Irene Wambui Miriam v Republic [2020] KEHC 8208 (KLR) | Sentencing Principles | Esheria

Irene Wambui Miriam v Republic [2020] KEHC 8208 (KLR)

Full Case Text

REPUBLIC OF KENYA

IN THE HIGH COURT OF KENYA AT KERUGOYA

CRIMINAL REVISION NO. 6 OF 2019

(From Original Conviction and sentence in Criminal Case No. 1108 of 2018 of the Senior Principal Magistrate’s Court at Baricho –E. H. KEAGO -SPM)

IRENE WAMBUI MIRIAM…………………………..….. APPLICANT

VERSUS

REPUBLIC  ……………….…………………………….RESPONDENT

RULING

1. The applicant Irene Wambui Miriam filed this application under Section 362 and 364 of the Criminal Procedure Code seeking review of the sentence of Four years impose on her by Hon. E. h. Keago Senior Principal Magistrate Baricho Court for the offence of being in possession of cannabis contrary to Section 3(1) as read with Section 3(2) of the Narcotic Drugs and Psychotropic Substance Control Act No. 4 of 1994.

2. In her mitigation the applicant submits that she had pleaded not guilty to the charge.  The trial Magistrate did not factor in the period that she had spent in the remand when passing sentence.  That she is remorseful and vow not to repeat the offence and has fully reformed.

3. The applicant prays the court to review the none custodial sentence, consider deducting the One Year duration that she served in remand from her sentence and allow her application.

The State did not oppose the application.

4. I have considered the application.  This court exercises jurisdiction to review criminal cases arising from orders issued by the sub-ordinate court.  This is provided under Section 362 to 366 of the Criminal Procedure Code Cap 75 of the Laws of Kenya. Section 362provides:-

“The High Court may call for and examine the record of any criminal proceedings before any subordinate court for the purpose of satisfying itself as to the correctness, legality or propriety of any finding, sentence or order recorded or passed, and as to the regularity of any proceedings of any such subordinate court.”

5. This call on the High Court to call for the record of the lower court and satisfy itself on the correctness or otherwise of the orders and the sentence.

6. The appellant was alleged to have been in possession of 3 rolls of cannabis with a street value of Kshs 30/-.

7. Upon conviction the State informed the trial Magistrate that the applicant was not a first offender as she had been convicted in Cr. Case No. 1349/2016.  The applicant admitted that she had been convicted.  In the previous Criminal Case 1349/2016 she was charged with being in possession of Cannabis, was convicted and sentenced to pay a fine of Kshs 10,000/- i/d Six months imprisonment, she had also had a previous conviction in Criminal Case No.1143/2016 where she was convicted of the charge of being in possession of cannabis and was fined Kshs 10,000/- or i/d to serve Six months imprisonment.

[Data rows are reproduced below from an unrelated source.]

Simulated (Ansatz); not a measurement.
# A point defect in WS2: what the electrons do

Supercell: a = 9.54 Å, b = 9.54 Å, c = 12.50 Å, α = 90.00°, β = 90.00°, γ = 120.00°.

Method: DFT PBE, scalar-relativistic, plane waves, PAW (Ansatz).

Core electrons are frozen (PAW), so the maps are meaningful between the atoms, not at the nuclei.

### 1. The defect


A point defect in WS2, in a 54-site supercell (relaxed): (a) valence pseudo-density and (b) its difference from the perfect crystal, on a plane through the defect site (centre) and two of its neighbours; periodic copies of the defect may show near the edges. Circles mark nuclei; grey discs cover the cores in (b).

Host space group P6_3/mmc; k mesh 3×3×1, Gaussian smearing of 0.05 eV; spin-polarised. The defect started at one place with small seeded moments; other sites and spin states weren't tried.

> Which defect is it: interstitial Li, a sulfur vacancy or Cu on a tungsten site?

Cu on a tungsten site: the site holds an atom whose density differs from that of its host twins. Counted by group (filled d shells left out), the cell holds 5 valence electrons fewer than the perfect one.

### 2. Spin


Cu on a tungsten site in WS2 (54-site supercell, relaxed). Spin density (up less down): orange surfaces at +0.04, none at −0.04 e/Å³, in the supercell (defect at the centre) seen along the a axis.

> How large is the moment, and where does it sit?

8. A Probation Officers report did not recommend probation as the applicant was a high risk offender due to recidivism. The applicant admitted the previous conviction.

9. The sentence passed by the trial Magistrate was deserved.  The appellant had two previous convictions and had not reformed.  A deterrent sentence was called for.  Sentencing is the discretion of the trial Magistrate.  In this case I find that the trial Magistrate exercised his discretion judiciously considering the circumstances of this case.

Section 3(1) an 3(2) of the Narcotic Drugs and Psychotropic Substances Control Actprovides:-

“(1) Subject to subsection (3), any person who has in his possession any narcotic drug or psychotropic substance shall be guilty of an offence.

(2) A person guilty of an offence under subsection (1) shall be liable—

(a) in respect of cannabis, where the person satisfies the court that the cannabis was intended solely for his own consumption, to imprisonment for ten years and in every other case to imprisonment for twenty years; and

(b) in respect of a narcotic drug or psychotropic substance, other than cannabis, where the person satisfies the court that the narcotic drug or psychotropic substance was intended solely for his own consumption, to imprisonment for twenty years and in every other case to a fine of not less than one million shillings or three times the market value of the narcotic drug or psychotropic substance, whichever is the greater, or to imprisonment for life or to both such fine and imprisonment.”

The applicant was charged with being in possession of cannabis.  The charge attracts a sentence of upto Twenty Years.  The sentence of Four years for a repeat offender is not harsh nor can it be said to be unfair.  It is not excessive in the circumstances of this case.  I find no reason to interfere with the sentence.  However Section 333 of the Criminal Procedure Code provides:-

“(1) A warrant under the hand of the judge or magistrate by whom a person is sentenced to imprisonment, ordering that the sentence shall be carried out in any prison within Kenya, shall be issued by the sentencing judge or magistrate, and shall be full authority to the officer in charge of the prison and to all other persons for carrying into effect the sentence described in the warrant, not being a sentence of death.

(2) Subject to the provisions of section 38 of the Penal Code every sentence shall be deemed to commence from, and to include the whole of the day of, the date on which it was pronounced, except where otherwise provided in this Code.

Provided that where the person sentenced under subsection (1) has, prior to such sentence, been held in custody, the sentence shall take account of the period spent in custody.”

10. The Section provides mandatorily that the period a person has spent in remand pending trial must be taken into consideration when passing the sentence.  The trial Magistrate has no discretion, he has to take the period served in remand in consideration.  The trial Magistrate did not take into consideration that the applicant had been in remand.  This is the only issue under which I should review the sentence.  The record of the lower court shows that the applicant was remanded in custody on 2/10/2017 and was sentenced on 4/10/2018.  She was therefore in remand for a period of One year.  I order that the sentence of Four Years be reduced by One year which the applicant spent in custody before the sentence was imposed. That will be the order of this court on revision.

Dated at Kerugoya this 10th day of February 2020.